Squid Game was a monster hit for Netflix, so it’s not surprising the platform is looking to repeat that success.
Image: Netflix

After a meeting with South Korean President Yoon Suk Yeol yesterday, Netflix announced it’s planning to invest $2.5 billion into “the creation of Korean series, films, and unscripted shows over the next four years” — which is a fancy way of saying Netflix is about to make a crapload of K-dramas.

The amount is double what Netflix has invested in K-dramas since 2016 — and it’s no surprise given the monumental success of Squid Game as well as The Glory and Physical: 100. In a statement, Netflix co-CEO Ted Sarandos said the company had “great confidence that the Korean creative industry will continue to tell great stories,” noting that Korean entertainment was “now at the heart of the global cultural zeitgeist.”

As a second-generation Korean American, this feels weird. Cool! But also extremely weird.

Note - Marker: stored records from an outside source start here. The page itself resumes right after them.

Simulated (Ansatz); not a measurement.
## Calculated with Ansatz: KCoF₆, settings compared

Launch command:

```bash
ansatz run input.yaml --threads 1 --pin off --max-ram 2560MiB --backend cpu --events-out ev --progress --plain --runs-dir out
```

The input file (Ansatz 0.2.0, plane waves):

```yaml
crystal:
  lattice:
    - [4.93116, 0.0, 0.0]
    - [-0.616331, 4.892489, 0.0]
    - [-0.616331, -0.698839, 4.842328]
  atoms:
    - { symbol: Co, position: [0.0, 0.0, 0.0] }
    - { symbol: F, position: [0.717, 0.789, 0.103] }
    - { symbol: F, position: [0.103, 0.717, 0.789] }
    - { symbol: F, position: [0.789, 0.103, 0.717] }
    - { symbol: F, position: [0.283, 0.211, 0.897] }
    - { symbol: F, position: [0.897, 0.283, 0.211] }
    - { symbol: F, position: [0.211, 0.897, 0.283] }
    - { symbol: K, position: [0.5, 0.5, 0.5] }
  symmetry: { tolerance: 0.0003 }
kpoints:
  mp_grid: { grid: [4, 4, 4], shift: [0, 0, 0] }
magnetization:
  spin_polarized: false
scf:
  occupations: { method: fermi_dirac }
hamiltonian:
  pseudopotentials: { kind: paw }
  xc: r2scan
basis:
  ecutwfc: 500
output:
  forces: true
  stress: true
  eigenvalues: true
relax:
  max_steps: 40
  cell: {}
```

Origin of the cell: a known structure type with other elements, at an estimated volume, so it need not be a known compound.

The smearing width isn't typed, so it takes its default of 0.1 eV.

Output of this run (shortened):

For most of my childhood, K-dramas were something I watched with my parents on “the Korean channel” on our boxy CRT. I barely remember half the shows — there was one with an old bald king who dressed in gold and had a snazzy eye patch — but I do remember how kids at school bullied me over the gimbap my mom packed in my lunchbox. The same kids also teased me for listening to K-pop artists like HOT and Baby VOX. So the recent shift in the cultural zeitgeist Sarandos refers to? The one where BTS and Blackpink are popular, Korean skincare floods TikTok, and Parasite wins an Oscar? The one responsible for the emergence of terms like koreaboo?

I wish I could show this to my younger self. How the culture I liked in secret, the one I shoved into the darkest corners of my brain when with my American American friends, would one day be at the heart of the global cultural zeitgeist. At the same time, there’s a part of me that’s irrationally frustrated and annoyed at how easy it’s all become — and how alone I still feel even though more non-Asian friends message me about their latest K-drama addiction than at any other point in my life.

In ye olden days, I used to have to go to a dingy mall basement in Flushing, New York, and rent bootleg DVDs from a dodgy grandpa. I’d watch episodes of a drama while visiting family on summer vacations. When I came back home, I’d have to scour the internet for episodes cut into a million parts in potato-quality resolution just to find out what happened. My first lesson in region-locked content was when I foolishly bought DVDs over the summer only to find they wouldn’t play in my American DVD player. Now, I can just open Netflix, and there are so many K-dramas, I don’t know where to start. And they’re even decently subtitled in English so anyone can watch, even if they lose some of the finer nuances. (See: the gganbu translation debacle in Squid Game.)

Now, I can just open Netflix, and there are so many K-dramas, I don’t know where to start

But the frustrating part of all this is how Netflix becomes, in a way, the arbiter of how the average American sees K-dramas. Yes, Squid Game was so popular it got a second season. Yes, it’s shockingly impressive that Netflix got Extraordinary Attorney Woo so quickly. (I used to wait months to get my hands on a reliable stream for an entire series.) But when my family and friends told me about Goblin (also known as Guardian: The Lonely and Great God), one of the most popular K-dramas of all time, starring Squid Game’s Gong Yoo, it was nowhere to be found on Netflix. When Bad Prosecutor came out this past fall, starring my current idol crush Do Kyung-soo, it was likewise missing in action.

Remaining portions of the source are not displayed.